问题
Input_dataframe
id name collection
111 aaaaa {"1":{"city":"city_1","state":"state_1","country":"country_1"},
"2":{"city":"city_2","state":"state_2","country":"country_2"},
"3":{"city":"city_3","state":"state_3","country":"country_3"}
}
222 bbbbb {"1":{"city":"city_1","state":"state_1","country":"country_1"},
"2":{"city":"city_2","state":"state_2","country":"country_2"},
"3":{"city":"city_3","state":"state_3","country":"country_3"}
}
here
id ==> string
name ==> string
collection ==> string (string representation of JSON_data)

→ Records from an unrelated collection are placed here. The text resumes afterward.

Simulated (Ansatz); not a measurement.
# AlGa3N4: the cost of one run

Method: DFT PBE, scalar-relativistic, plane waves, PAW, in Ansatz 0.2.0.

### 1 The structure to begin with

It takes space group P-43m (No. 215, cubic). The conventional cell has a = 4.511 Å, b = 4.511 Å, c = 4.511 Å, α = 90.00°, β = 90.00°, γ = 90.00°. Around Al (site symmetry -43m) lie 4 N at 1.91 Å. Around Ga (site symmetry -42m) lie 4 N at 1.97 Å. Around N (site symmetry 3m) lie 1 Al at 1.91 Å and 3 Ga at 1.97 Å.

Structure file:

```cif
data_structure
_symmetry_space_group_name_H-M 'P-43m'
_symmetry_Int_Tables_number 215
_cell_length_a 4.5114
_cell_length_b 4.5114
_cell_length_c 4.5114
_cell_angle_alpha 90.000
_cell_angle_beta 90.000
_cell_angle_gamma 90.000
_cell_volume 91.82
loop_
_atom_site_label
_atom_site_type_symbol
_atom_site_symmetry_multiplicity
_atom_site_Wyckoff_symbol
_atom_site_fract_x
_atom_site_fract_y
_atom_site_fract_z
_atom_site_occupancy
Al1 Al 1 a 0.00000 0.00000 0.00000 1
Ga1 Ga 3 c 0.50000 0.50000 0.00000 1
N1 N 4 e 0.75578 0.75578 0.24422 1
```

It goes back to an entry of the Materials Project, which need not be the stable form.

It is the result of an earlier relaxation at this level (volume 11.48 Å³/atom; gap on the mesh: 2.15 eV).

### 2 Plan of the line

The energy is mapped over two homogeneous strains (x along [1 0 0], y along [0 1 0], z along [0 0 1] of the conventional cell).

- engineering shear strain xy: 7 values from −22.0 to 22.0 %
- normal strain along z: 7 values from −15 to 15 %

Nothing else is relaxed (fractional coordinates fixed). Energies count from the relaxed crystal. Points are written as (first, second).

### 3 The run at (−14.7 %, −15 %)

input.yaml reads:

I want something like this
output_dataframe
id name key value
111 aaaaa "1" {"city":"city_1","state":"state_1","country":"country_1"},
111 aaaaa "2" {"city":"city_2","state":"state_2","country":"country_2"},
111 aaaaa "3" {"city":"city_3","state":"state_3","country":"country_3"}
222 bbbbb "1" {"city":"city_1","state":"state_1","country":"country_1"},
222 bbbbb "2" {"city":"city_2","state":"state_2","country":"country_2"},
222 bbbbb "3" {"city":"city_3","state":"state_3","country":"country_3"}
if my collection
attribute type is either map
or array
then explode
function will do my task. But i have collection
as a string type(JSON_data)
how can i get output_dataframe?
Please let me know
NOTE collection attribute may have nested and unpredictable schema.
{
"1":{"city":"city_1","state":"state_1","country":"country_1"},
"2":{"city":"city_2","state":"state_2","country":"country_2","a":
{"aa":"111"}},
"3":{"city":"city_3","state":"state_3"}
}
回答1:
you have this function from_json that will do the job. It will convert your string, then you can use explode.
回答2:
Give the json schema and get the values to the column, and I make struct column from the json.
import pyspark.sql.functions as f
from pyspark.sql.types import *
schema = StructType([
StructField('1', StructType([
StructField('city', StringType(), True),
StructField('state', StringType(), True),
StructField('country', StringType(), True),
]), True),
StructField('2', StructType([
StructField('city', StringType(), True),
StructField('state', StringType(), True),
StructField('country', StringType(), True),
]), True),
StructField('3', StructType([
StructField('city', StringType(), True),
StructField('state', StringType(), True),
StructField('country', StringType(), True),
]), True),
])
df2 = df.withColumn('collection', f.from_json('collection', schema))
cols = df2.select('collection.*').columns
df2.withColumn('collection', f.arrays_zip(f.array(*map(lambda x: f.lit(x), cols)), f.array('collection.*'))) \
.withColumn('collection', f.explode('collection')) \
.withColumn('key', f.col('collection.0')) \
.withColumn('value', f.col('collection.1')) \
.drop('collection').show(10, False)
+---+-----+---+----------------------------+
|id |name |key|value |
+---+-----+---+----------------------------+
|111|aaaaa|1 |[city_1, state_1, country_1]|
|111|aaaaa|2 |[city_2, state_2, country_2]|
|111|aaaaa|3 |[city_3, state_3, country_3]|
|222|bbbbb|1 |[city_1, state_1, country_1]|
|222|bbbbb|2 |[city_2, state_2, country_2]|
|222|bbbbb|3 |[city_3, state_3, country_3]|
+---+-----+---+----------------------------+
回答3:
Here is a hacky solution (not ideal as it uses the underlying RDD
) but I have tested it on the scenario where the schema is inconsistent and it seems to be robust:
from pyspark.sql import Row
rdd1 = df.rdd
rdd1.map(lambda x: [(key, val) if key != 'collection' else (key, eval(val))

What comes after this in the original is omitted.